Question

Charge Q acts as a point charge to create an electric field it's strength measured at a distance of 30 cm away is 40N/C the magnitude of electric field strength that you would expect to measured at a distance of 60 cm away would be ?

• A. 10 N/C
• B. 160 N/C
• C. 4.4 N/C
• D. 400 N/C

Answer 1

Answer: (A)

10 N/C

Answer 2

The electric field strength ($E$) due to a point charge ($Q$) at a distance ($r$) is given by the formula:

$E = k \frac{Q}{r^2}$

where $k$ is Coulomb's constant.

This formula shows that the electric field strength is inversely proportional to the square of the distance from the point charge ($E \propto \frac{1}{r^2}$).

Given:

• Initial distance, $r_1 = 30 \text{ cm}$
• Initial electric field strength, $E_1 = 40 \text{ N/C}$
• Final distance, $r_2 = 60 \text{ cm}$

We want to find the electric field strength $E_2$ at distance $r_2$.

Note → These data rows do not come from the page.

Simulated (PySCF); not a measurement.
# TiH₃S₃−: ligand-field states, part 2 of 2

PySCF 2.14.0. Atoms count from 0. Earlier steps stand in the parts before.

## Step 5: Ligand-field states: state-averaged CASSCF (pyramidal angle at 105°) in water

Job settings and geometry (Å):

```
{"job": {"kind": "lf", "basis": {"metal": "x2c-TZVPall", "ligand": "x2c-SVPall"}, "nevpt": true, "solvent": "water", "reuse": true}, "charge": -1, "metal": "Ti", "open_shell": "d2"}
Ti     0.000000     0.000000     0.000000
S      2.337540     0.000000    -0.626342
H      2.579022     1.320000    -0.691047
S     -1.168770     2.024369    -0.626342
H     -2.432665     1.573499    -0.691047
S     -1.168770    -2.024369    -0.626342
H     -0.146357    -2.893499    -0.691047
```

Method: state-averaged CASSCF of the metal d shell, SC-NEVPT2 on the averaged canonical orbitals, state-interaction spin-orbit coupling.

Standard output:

Using the proportionality, we can set up a ratio:

$\frac{E_2}{E_1} = \frac{k \frac{Q}{r_2^2}}{k \frac{Q}{r_1^2}}$

$\frac{E_2}{E_1} = \frac{r_1^2}{r_2^2}$

$\frac{E_2}{E_1} = \left(\frac{r_1}{r_2}\right)^2$

Substitute the given values:

$\frac{E_2}{40 \text{ N/C}} = \left(\frac{30 \text{ cm}}{60 \text{ cm}}\right)^2$

$\frac{E_2}{40 \text{ N/C}} = \left(\frac{1}{2}\right)^2$

$\frac{E_2}{40 \text{ N/C}} = \frac{1}{4}$

Now, solve for $E_2$:

$E_2 = 40 \text{ N/C} \times \frac{1}{4}$

$E_2 = 10 \text{ N/C}$

The magnitude of the electric field strength at a distance of 60 cm away would be 10 N/C.